Library Databases (Sample Scenarios from the CSTB)
A student uses the library's electric database and journals without paying for services. The library has liability or obligation to enforce policy. This is one of 5 scenarios that discuss computers and Internet privacy, sampled from a publication of the Computer Science and Telecommunications Board (CSTB).
The library of a large university connected to the Internet subscribes to an electronic database (accessible via a gateway on the library system) and an electronic journal (to be distributed to subscribers by electronic mail). The database owner provides access for up to six users at a time, for a flat fee to be paid by the library. The electronic journal provides its electronic mail service to subscribers who have authorized the charge for the subscription against their Master Card accounts, Anyone can post materials to public areas on the system.
- The library discovers that a student has defeated the six-user limit and regularly logs onto the database as an extra user. What liability/obligation does the library have to the database provider? Must it report this security breach to the database provider? Should the university discipline the student? Does it have an obligation to change its system? What obligations stem from copyright law and what obligations turn on the contract between the parties?
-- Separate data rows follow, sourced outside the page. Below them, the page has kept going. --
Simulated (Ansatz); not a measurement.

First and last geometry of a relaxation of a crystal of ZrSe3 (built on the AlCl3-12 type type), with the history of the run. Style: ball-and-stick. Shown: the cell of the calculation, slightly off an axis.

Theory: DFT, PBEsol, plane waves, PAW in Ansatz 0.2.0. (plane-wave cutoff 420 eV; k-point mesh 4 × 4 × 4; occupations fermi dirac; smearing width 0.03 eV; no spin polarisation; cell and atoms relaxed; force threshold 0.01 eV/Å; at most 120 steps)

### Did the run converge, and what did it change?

- A faculty member regularly copies and posts portions of the journal in a public area of the system. She invites her students to access these areas, so that they can discuss these materials in class. What liability, if any, does the university have for infringement of copyright? What if the journal is already available to students in paper form in the library? May the journal require by contract that copies not be redistributed to more than a stated number of people or that copied materials not consist of more than a stated portion of the journal? How can the journal enforce the contract?
- A graduate student/lecturer figures out how to send an electronic mail message that looks like it is part of the journal distribution. This fake edition of the journal defames an innocent non-public figure. Is the university liable? Must it discipline the graduate student? What recourse does the journal have?
- After having received a copy of the journal, a student refuses to pay the Master Card bill for her subscription. The journal claims that the library should make good on this charge, or at least help the journal collect from the student (perhaps putting the charge on the student's bill from the bursar). Result? Should the journal be entitled to cut off all subscriptions through the library unless the university cooperates?
- An assistant librarian excerpts portions of the database on a particular subject and includes them in a newsletter distributed by electronic mail. The university charges for subscriptions to this newsletter by users who are not otherwise affiliated with the university. Because the newsletter has accurate excerpts of the best materials on its narrow topic, many non-university readers cancel their subscriptions to the database. If the newsletter uses only a tiny portion of the overall materials in the database, can the database provider enjoin the redistribution as copyright infringement? What if the database consists entirely or substantially of materials (e.g., government documents) that are, individually, in the public domain? If such excerpts are held legal under fair use, can the database provider ban the redistribution by contract? Is that the best strategy for the database provider to use to protect its interests and maximize its revenue?
This scenario was excerpted from the NRC report entitled Rights and Responsibilities of Participants in Networked Communities (NAP 1994). Each scenario in the report includes additional materials and commentaries on the significant issues.